REASONS FOR DECISION
- On 23 February 2017, Image Property filed an application seeking termination of Andre and Kevin Eastment’s tenancy of premises 9/1 St Pauls Terrace, Spring Hill. The application came before the Tribunal on 3 April 2017. The applicant, Image Property, appeared and sought a warrant of possession. The respondents, Andre and Kevin Eastment, did not appear. A termination order was made.
- On 10 April 2017, Andre Eastment filed an application to reopen the initiating application. The next day, he filed an application to stay the Tribunal’s decision of 3 April 2017. On 11 April 2017, the Tribunal granted an interim order suspending the operation of the termination order and the warrant of possession until further other.
- Section 138 of the Queensland Civil and Administrative Tribunal Act 2009 (Qld) (QCAT Act) states that if a party has a reasonable excuse for non-attendance at hearing, then the application can be reopened and heard afresh.

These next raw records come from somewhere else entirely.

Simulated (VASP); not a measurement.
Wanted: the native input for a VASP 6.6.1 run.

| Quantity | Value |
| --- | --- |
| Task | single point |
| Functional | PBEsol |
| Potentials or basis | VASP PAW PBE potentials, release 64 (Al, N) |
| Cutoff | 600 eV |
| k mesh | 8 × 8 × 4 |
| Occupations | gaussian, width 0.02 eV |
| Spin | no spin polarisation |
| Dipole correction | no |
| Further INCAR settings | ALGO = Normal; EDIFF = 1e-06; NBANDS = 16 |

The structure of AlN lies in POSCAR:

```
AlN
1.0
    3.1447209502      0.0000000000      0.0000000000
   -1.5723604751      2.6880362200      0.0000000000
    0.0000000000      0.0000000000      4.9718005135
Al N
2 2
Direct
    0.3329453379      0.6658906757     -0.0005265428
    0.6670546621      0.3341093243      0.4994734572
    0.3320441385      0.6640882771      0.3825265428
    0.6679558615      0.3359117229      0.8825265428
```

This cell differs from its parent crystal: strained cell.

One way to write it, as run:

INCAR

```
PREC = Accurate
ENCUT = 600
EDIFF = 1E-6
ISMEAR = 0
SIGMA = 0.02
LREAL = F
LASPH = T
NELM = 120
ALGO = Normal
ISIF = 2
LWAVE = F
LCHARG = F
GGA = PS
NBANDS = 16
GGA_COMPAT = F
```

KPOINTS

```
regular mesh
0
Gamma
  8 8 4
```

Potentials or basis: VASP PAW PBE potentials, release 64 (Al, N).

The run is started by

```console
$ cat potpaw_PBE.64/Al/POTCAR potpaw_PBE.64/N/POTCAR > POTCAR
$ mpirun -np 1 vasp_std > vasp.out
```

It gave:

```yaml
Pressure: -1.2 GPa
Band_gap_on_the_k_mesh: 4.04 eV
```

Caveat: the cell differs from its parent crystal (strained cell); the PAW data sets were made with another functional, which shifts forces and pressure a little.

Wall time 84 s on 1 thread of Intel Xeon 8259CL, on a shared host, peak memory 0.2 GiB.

- In his application to reopen, Andre Eastment apologised for not attending the hearing. He said he had given authority for a Mr Peter Murphy from Tenants Queensland to represent him at hearing. He said he ‘forwarded all of the material relating to the above the application to his office’. He said, after ringing Mr Murphy’s office the week prior to the hearing, he was advised that Mr Murphy was on holidays and was to return the morning of the hearing; that he was then advised that Mr Murphy had been called away to Rockhampton due to the flood crisis and could not represent him at the hearing.
- Mr Eastment said as he had given all the paperwork to Mr Murphy’s office he was mistaken ‘that the hearing was on Tuesday and was planning to attend until I retrieved a copy of the application and realised that it was listed for Monday’. Mr Eastment asserted there had been a misunderstanding and that he had been seriously let down without notice.
- The Appeal Tribunal’s decision of Breezeway Developments Pty Ltd v ADG Hydraulics Pty Ltd (Breezeway), a joint decision of the then QCAT President, Wilson J, and Member Gardiner turned on the same point as here, namely, whether there was a reasonable excuse for not attending the hearing. In Breezeway the appellant company’s representatives misread the hearing date on the Notice of Hearing and turned up at the courthouse two days later. Wilson J stated:
The incorrect reading of a plainly notified date does not, I think, qualify. QCAT has statutory obligations to deal with matters in ways that are accessible, economical and quick…
- Wilson J went on to say (footnotes omitted):
…parties are expected to present their own cases, and act in their own interests.
That statutory regime places obligations upon parties themselves: to take care in their dealings with Tribunal matters, and to act in their own best interests. QCAT’s resources for the resolution of disputes serve, as the High Court has recently observed ‘…the public as a whole, not merely the parties to the proceedings’.
The document Breezeway Developments received from QCAT giving it notice of the date of the mediation, or hearing, was an important one. Its officers and staff were required to pay attention to its contents. Nothing, it appears, impeded Breezeway Developments’ comprehension of the document or its opportunity to learn, from it, the correct date.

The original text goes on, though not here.